Alicia Boor from the Cottonwood District Extension District shared the reasons for the season’s traditional greenery with eight members of Great Bend Garden Club during their December meeting. The greenery used in our Christmas Season’s decorations has rich traditions from around the world.  

The beautiful poinsettias are a tropical plant brought originally from Mexico by a missionary who found them being used by the churches there because of their Christian tradition of bringing a gift to the Christ child. When a poor child had nothing to bring except some green leaves he had gathered, the story goes that because of the child’s gift of faith, the leaves turned to red like the leaves of the poinsettia plant. In the United States poinsettias are only grown in green houses and must be protected from winter weather.

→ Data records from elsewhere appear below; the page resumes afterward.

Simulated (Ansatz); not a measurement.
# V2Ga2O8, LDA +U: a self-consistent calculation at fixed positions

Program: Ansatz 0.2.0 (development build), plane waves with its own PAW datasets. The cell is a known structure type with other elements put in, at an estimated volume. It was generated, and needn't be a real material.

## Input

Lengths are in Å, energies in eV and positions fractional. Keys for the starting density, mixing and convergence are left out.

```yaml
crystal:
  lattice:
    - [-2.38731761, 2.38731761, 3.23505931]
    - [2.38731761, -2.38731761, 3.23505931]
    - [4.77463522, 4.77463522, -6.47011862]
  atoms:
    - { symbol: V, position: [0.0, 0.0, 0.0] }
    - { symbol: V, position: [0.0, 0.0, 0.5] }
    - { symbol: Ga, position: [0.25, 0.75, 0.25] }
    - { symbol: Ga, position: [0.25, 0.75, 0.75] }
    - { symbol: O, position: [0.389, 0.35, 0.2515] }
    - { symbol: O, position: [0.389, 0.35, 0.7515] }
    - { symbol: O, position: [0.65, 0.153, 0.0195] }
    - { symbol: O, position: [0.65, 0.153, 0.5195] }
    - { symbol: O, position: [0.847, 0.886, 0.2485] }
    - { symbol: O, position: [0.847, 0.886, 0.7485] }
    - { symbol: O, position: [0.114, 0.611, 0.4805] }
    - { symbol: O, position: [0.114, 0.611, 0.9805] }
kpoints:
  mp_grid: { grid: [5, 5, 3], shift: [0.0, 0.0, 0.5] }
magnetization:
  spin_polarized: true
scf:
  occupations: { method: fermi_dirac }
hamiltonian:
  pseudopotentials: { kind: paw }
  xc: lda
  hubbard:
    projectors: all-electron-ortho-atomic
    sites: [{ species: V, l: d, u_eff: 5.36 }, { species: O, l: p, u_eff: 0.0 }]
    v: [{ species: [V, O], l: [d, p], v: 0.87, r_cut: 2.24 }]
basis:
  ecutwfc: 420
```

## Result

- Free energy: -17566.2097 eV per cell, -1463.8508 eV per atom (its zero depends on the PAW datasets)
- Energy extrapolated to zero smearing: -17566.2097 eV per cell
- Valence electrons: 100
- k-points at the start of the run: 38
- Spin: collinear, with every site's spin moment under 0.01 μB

The practice of using holly berries at Christmas comes from an ancient Druid tradition of hanging the evergreen holly over their doorways as a symbol of rebirth and renewed life following a long winter. A humorous old tradition concerning holly was that if a wife brought holly home on a sunny, warm day she could rule the household for the year. If she brought it home on a cold, dreary day, her husband could rule the house.

Mistletoe is a common symbol of love used at Christmas time because of a story from Scandinavian mythology. Baldur, the son of the Norse god Thor, was shot and killed by an arrow covered with mistletoe, the only plant that hadn’t vowed to his wife never to cause the death of Baldlur. When other gods managed to raise Baldur from the dead, his wife was so pleased, she declared the mistletoe the plant of love and vowed to kiss anyone who passed under it.

According to a legend, one Christmas Eve, a Jesuit missionary named Father Jose was finding it hard to gain the trust and faith of the Bolivian children he was trying to teach. While praying for guidance, he heard the children singing a song he had taught them and carrying to the church armfuls of a jungle flower they had gathered. That flower became known as the Christmas cactus.

The tradition of evergreen trees that have become our Christmas trees is said to have originated with Martin Luther. One night when marveling at a sky filled with stars behind a row of evergreens, he cut one down, took it inside and covered it with candles to represent what he had seen. This tradition of an evergreens representing both natural and spiritual life came to America originally from Germany.